1. Do not Place Too Much Faith In The Star Rating From Morningstar – Some of the best mutual funds may not receive the best Morningstar rating, and even funds that get five stars from this company can still perform dismally in the future. Past performance and future performance are two different things, and the Morningstar rating system is only based on past performance. According to Morninstar fund research president Don Phillips the star rating should only be used to determine how well a fund has performed in the past, and should not be considered an indicator of how well a mutual fund will perform in the future.
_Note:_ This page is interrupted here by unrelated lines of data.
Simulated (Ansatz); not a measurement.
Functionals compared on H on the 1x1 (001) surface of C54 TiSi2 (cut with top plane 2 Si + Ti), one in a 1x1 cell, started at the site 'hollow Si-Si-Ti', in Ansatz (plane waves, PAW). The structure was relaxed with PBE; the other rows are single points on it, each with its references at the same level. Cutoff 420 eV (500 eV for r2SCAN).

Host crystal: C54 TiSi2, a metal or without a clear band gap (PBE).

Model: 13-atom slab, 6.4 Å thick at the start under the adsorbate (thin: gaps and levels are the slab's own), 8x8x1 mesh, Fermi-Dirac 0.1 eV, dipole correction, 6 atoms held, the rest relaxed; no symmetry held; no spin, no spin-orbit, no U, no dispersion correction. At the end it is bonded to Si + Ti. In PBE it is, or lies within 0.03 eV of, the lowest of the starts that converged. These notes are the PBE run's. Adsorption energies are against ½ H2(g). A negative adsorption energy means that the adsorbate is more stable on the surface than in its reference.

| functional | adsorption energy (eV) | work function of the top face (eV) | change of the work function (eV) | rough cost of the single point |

2. Avoid Actively Managed Funds – A common myth is that the best mutual funds are those that are actively managed, and the facts do not bear out this misconception. The opposite is actually true, because as a whole actively managed funds tend to perform worse than those without active management. In addition active management tends to drive the cost of investing in these funds up so they are more expensive. Approximately 66% of funds that are actively managed will not meet the benchmark set, much less exceeded this goal.
3. The Facts Reported by The Fund Family Is Not Always The Whole Story – When the mutual fund families provide reports about the returns for the funds the family offers this information can be misleading. A large number of underperforming funds are liquidated or absorbed into other funds, and the initial fund basically disappears. Around 33% of actively managed funds will go this route, though this percentage is somewhat smaller for other funds. Investors may get glowing information about the successful funds that the fund family offers and the funds which did not succeed are not stated at all in the reports.
4. Expense Ratios and Turnover Rate Matter A Lot – The best mutual funds are those that have a low expense ratio and a low turnover rate. Funds that have a high expense ratio cost more for investors, and this cost is deducted from the investment return. A high turnover rate also means higher fees, because of the investment expenses involved whenever the fund buys or sells an investment. These costs are passed along to investors in the fund, and will result in a lower return on investment. A better choice is to pick funds that keep the turnover rate and expense ratio low, so there is more capital to compound and a larger future investment balance.
5. Load Fees Are Normally Unnecessary Expense – Some experts believe that the best mutual funds are load funds, but most experts agree that load fees are not necessary. A load fund charges a fee which is designed to cover the cost of the investment advice received, but some unscrupulous brokers will direct clients to load fees to increase the amount that the broker makes on the investment. Some load funds pay the broker for every investor directed to the specific fund. If investment advice is actually needed then a financial planner may be a better choice, and if this advice is not needed the load fee is a waste of money.